I want to use a timer function in my program. Following the example at How to use clock() in C++, my code is:
int main()
{
std::clock_t start = std::clock();
while (true)
{
double time = (std::clock() - start) / (double)CLOCKS_PER_SEC;
std::cout << time << std::endl;
}
return 0;
}
On running this, it begins to print out numbers. However, it takes about 15 seconds for that number to reach 1. Why does it not take 1 second for the printed number to reach 1?

Actually it is a combination of what has been posted. Basically as your program is running in a tight loop, CPU time should increase just as fast as wall clock time.
But since your program is writing to stdout and the terminal has a limited buffer space, your program will block whenever that buffer is full until the terminal had enough time to print more of the generated output.
This of course is much more expensive CPU wise than generating the strings from the clock values, therefore most of the CPU time will be spent in the terminal and graphics driver. It seems like your system takes about 14 times the CPU power to output that timestamps than generating the strings to write.

std::clock returns cpu time, not wall time. That means the number of cpu-seconds used, not the time elapsed. If your program uses only 20% of the CPU, then the cpu-seconds will only increase at 20% of the speed of wall seconds.

std::clock
Returns the approximate processor time used by the process since the beginning of an implementation-defined era related to the program's execution. To convert result value to seconds divide it by CLOCKS_PER_SEC.
So it will not return a second until the program uses an actual second of the cpu time.
If you want to deal with actual time I suggest you use the clocks provided by <chrono> like std::steady_clock or std::high_resolution_clock

Why is the CPU time different with every execution of this program?
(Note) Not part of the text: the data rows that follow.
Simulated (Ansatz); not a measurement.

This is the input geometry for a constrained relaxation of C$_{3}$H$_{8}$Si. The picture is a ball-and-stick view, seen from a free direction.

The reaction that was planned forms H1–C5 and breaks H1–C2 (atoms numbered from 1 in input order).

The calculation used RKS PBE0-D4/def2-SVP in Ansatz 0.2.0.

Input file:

I have a hard time understanding processor time. The result of this program:
#include <iostream>
#include <chrono>
// the function f() does some time-consuming work
void f()
{
volatile long double d;
int size = 10000;
for(int n=0; n<size; ++n)
for(int m=0; m<size; ++m)
d = n*m;
}
int main()
{
std::clock_t start = std::clock();
f();
std::clock_t end = std::clock();
std::cout << "CPU time used: "
<< (end - start)
<< "\n";
}
Seems to randomly fluctuate between 210 000, 220 000 and 230 000. At first I was amazed, why these discrete values. Then I found out that std::clock() returns only approximate processor time. So probably the value returned by std::clock() is rounded to a multiple of 10 000. This would also explain why the maximum difference between the CPU times is 20 000 (10 000 == rounding error by the first call to std::clock() and 10 000 by the second).
But if I change to int size = 40000; in the body of f(), I get fluctuations in the ranges of 3 400 000 to 3 500 000 which cannot be explained by rounding.
From what I read about the clock rate, on Wikipedia:
The CPU requires a fixed number of clock ticks (or clock cycles) to
execute each instruction. The faster the clock, the more instructions
the CPU can execute per second.
That is, if the program is deterministic (which I hope mine is), the CPU time needed to finish should be:
Always the same
Slightly higher than the number of instructions carried out
My experiments show neither, since my program needs to carry out at least 3 * size * size instructions. Could you please explain what I am doing wrong?

First, the statement you quote from Wikipedia is simply false.
It might have been true 20 years ago (but not always, even
then), but it is totally false today. There are many things
which can affect your timings:
The first: if you're running on Windows, clock is broken,
and totally unreliable. It returns the difference in elapsed
time, not CPU time. And elapsed time depends on all sorts of
other things the processor might be doing.
Beyond that: things like cache misses have a very significant
impact on time. And whether a particular piece of data is in
the cache or not can depend on whether your program was
interrupted between the last access and this one.
In general, anything less than 10% can easily be due to the
caching issues. And I've seen differences of a factor of 10
under Windows, depending on whether there was a build running or
not.

You don't state what hardware you're running the binary on.
Does it have an interrupt driven CPU ?
Is it a multitasking operating system ?
You're mistaking the cycle time of the CPU (the CPU clock as Wikipedia refers to) with the time it takes to execute a particular piece of code from start to end and all the other stuff the poor CPU has to do at the same time.
Also ... is all your executing code in level 1 cache, or is some in level 2 or in main memory, or on disk ... what about the next time you run it ?

Your program is not deterministic, because it uses library and system functions which are not deterministic.
As a particular example, when you allocate memory this is virtual memory, which must be mapped to physical memory. Although this is a system call, running kernel code, it takes place on your thread and will count against your clock time. How long it takes to do this will depend on what the overall memory allocation situation is.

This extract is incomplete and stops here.